7/10 The Netherlands has produced a few notable singer-songwriter talents in recent years – Caro Emerald, Laura Jansen, Marike Jager – but one that really stands out from the pack is dusky-voiced Dutch-American Signe Tollefsen. Her 2009 eponymous debut was an accomplished foray into lucid folk-noir and netted the redhead numerous awards. Now with weighty expectations to live up to, Tollefsen is taking her time over album number two and so Baggage, a covers EP, presents a timely distraction for her growing international fanbase. Trust Tollefsen not to take the easy option, however, for the six songs here include several deemed hallowed and, frankly, unbetterable.
Baggage gets off to a neutral start with a measured, drowsy take on American standard ‘You Are My Sunshine’ that robs the track of all its imprinted cheesiness from years of overuse in TV ad jingles. Tollefsen’s version is silky and sad, adopting a little-recorded variation on the lyrics that underlines the song’s inherent melancholy. Fellow Dutch act and tour companions The Woodwards feature next as Tollefsen takes on the band’s ‘No Thank You’, turning it into an enveloping bluesy lullaby with darkness at its core. So far, so-so, but from there Tollefsen treads into dangerous waters with mixed success. She’s not the first person to cover Portishead’s enduring ‘Glory Box’, nor PJ Harvey’s near-sacred ‘Down By The Water’, but it’s still a relatively contentious move to mess with these songs, and it’s a rare artist who can shoulder the comparisons. Tollefsen, luckily, gets away with it better than most.
Beth Gibbons is a torch singer of a very different stripe, but ‘Glory Box’ works when pushed even further in the direction of that time-honoured style with an elegant arrangement of layered violins and low-mixed backing vocals that sound as if transplanted from a warped old vinyl. What Tollefsen’s singing lacks in Gibbons’ ashen sensuality, it atones for satisfactorily with its soaring siren calls and fluid sensitivity to the lyric. More daring by half is the intro to ‘Down By The Water’, first for its audacious lifting of a segment of the melody from Joanna Newsom’s ‘The Book Of Right-On’ and second, for the breathy, sinister overlaid vocals that chant the title alone for a full minute before the familiarity of Harvey’s “Little fish, big fish…” refrain signals the song’s proper arrival. It takes a bit of getting used to, but Tollefsen deserves substantial kudos for showing some creative nous where others would embarrass themselves.

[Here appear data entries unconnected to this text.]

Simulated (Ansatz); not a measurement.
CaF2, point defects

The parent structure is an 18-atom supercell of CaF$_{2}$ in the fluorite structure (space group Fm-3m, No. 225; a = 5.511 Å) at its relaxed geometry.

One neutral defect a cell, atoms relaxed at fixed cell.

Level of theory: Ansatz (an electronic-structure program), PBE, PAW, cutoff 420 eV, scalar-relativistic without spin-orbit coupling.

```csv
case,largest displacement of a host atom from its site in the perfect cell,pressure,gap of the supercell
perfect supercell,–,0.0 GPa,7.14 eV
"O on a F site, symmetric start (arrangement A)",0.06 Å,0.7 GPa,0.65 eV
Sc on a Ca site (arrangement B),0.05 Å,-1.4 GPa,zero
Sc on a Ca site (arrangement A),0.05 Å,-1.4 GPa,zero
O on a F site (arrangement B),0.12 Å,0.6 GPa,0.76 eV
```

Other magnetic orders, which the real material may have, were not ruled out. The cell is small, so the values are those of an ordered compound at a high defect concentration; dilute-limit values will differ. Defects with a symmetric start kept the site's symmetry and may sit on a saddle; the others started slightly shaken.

Between these covers of two of England’s most towering female talents sits Tollefsen’s interpretation of Michael Jackson’s ‘Dirty Diana’, almost unrecognisable as an acoustic, atmospheric ballad. Keeping the melody strong, Tollefsen transforms it into a work of gripping intensity and desperate beauty that crystallises brilliantly come the fourth minute. Completing the set is a headswimming take on David Bowie’s ‘As The World Falls Down’ from the ‘Labyrinth’ soundtrack, providing a gentle, nostalgic finale to a surprisingly savvy collection. There’s no doubting Tollefsen’s belief in her chosen material, the outcome being an exceptionally committed, if seldom thrilling, set that does nothing but justice to the singer’s good name.